"Rafael J. Wysocki" <raf...@kernel.org> writes:

> On Wed, Jun 20, 2018 at 11:27 AM, Felipe Balbi <ba...@kernel.org> wrote:
>>
>> Hi,
>>
>> Tony Lindgren <t...@atomide.com> writes:
>>> * Felipe Balbi <ba...@kernel.org> [180619 01:23]:
>>>> This is a direct consequence of not paying attention to the order of
>>>> things. If driver were to assume that pm_domain->activate() would do the
>>>> right thing for the device -- meaning that probe would run with an
>>>> active device --, then we wouldn't need that pm_runtime_get() call on
>>>> probe at all. Rather we would follow the sequence:
>>>>
>>>>      pm_runtime_forbid()
>
> Why do you need the _forbid() thing?
>
> Does the default user space control setting need to be changed?

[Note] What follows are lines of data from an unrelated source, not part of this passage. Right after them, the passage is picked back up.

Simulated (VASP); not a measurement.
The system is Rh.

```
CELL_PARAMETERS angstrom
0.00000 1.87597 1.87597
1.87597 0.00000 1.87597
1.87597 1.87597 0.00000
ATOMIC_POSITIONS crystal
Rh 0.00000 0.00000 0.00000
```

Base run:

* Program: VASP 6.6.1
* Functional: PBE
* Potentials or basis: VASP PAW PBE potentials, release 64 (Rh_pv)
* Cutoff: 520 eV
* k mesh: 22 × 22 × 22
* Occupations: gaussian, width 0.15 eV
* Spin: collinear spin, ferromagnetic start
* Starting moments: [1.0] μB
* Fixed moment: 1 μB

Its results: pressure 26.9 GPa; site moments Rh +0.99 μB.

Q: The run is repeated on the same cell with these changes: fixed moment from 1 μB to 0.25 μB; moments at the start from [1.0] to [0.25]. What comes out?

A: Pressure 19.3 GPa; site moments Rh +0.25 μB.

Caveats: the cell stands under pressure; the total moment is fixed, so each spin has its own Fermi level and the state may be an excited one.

wouldn't that race with a udev rule writing "auto" power/control as soon
as device is added?

>>>> (If you need to know why the pm_runtime_put_noidle(), remember that
>>>> pm_runtime_set_active() increments the usage counter, so
>>>> pm_runtime_put_noidle is basically allowing pm_runtime to happen as soon
>>>> as userspace writes "auto" to /sys/..../power/control)
>>>
>>> I wonder if we could also remove the need for drivers to call
>>> pm_runtime_putnoidle() at the end of the probe? If we had
>>> pm_runtime_init_enabled() implemented.
>>
>> probably not. We want to block runtime pm during probe, until the device
>> is fully initialized, the only way to do that is to increment rpm usage
>> counter.
>
> That or enable it only at the end.  But I guess you want to
> runtime-resume it earlier, don't you?

well, if arch implements pm_domain->activate() and guarantees that
device is already running, with clocks stable during probe, then
enabling runtime pm at the end is probably the best idea.